But no feeling of animosity seeps into these pages, not even when Mr Aitken tells stories to Thatcher's discredit - as he does often. On the contrary, as a Tory MP for 24 years, he fails to recognise her political failings. Thatcher almost destroyed the Commonwealth. She exalted what Tory prime ministers like Harold Macmillan and Edward Heath condemned as "the unacceptable face of capitalism", added to social discontent by creating an army of unemployed and divided the country financially and geographically. The North of England was reduced to almost a poverty-stricken wasteland.
Does anyone remember her fondly? Jim Prior, leader of the "wets" in her Cabinet, thought she was "vindictive and nasty". Tim Bell, her favourite advertising man, called her "the old bat". Even Bernard Ingham, her loyal press secretary, found her "the most tactless woman" he had ever met. Some spoke of "her tendency to fly off the handle too early, her capacity to get the wrong end of the stick and her reluctance to apologise". Others accused her of "governessy hatred", of being a "stubborn Salome" who "liked to hog the limelight". Even Mr Aitken says her triumphs in the South Atlantic and at the 1983 election "brought hubris to her style of leadership"; she had "a cruel and capricious way of running a government"; and that her abrasive man-management was "her long-term Achilles' heel".
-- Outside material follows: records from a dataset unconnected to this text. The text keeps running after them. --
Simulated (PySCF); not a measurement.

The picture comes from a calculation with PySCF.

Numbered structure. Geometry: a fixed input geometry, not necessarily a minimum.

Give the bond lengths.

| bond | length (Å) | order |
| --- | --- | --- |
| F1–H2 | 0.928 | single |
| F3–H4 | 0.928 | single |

That was especially evident when her longest-serving Cabinet minister, Geoffrey Howe, plunged in the dagger in his famous resignation speech. Another result of ham-handed man-management: Mr Howe was heard in pindrop silence by a packed chamber giving the speech maximum effect because the Speaker, Bernard Weatherill, had arranged things so. Mr Aitken suspects Weatherill had neither forgotten nor forgiven her arrogant attempt to prevent him becoming Speaker - something she had no right to do.
Mr Aitken is dazzled by Thatcher's absorption with power and the joy she took - true sign of the arriviste - in hobnobbing with stellar world figures like Mikhail Gorbachev, Ronald Reagan and François Mitterrand. If "the corpulent Kohl" and "the reptilian Giscard" were not her favourites, that was, Mr Aitken explains, because "she could not forget the shadows of Nazi Germany and Vichy France". Serve her snobbish little soul right for being brought down by something as trivial as the poll tax and someone as pedestrian as John Major, whose lower middle-class origins she sneered at.
Although nothing came of Thatcher's potential India links, Mr Aitken's daughter Alexandra married a full-bearded Nihang Sikh, Inderjot Singh, changed her name to Harvinder Kaur Khalsa and began wearing a white turban. But that's no part of the Thatcher story.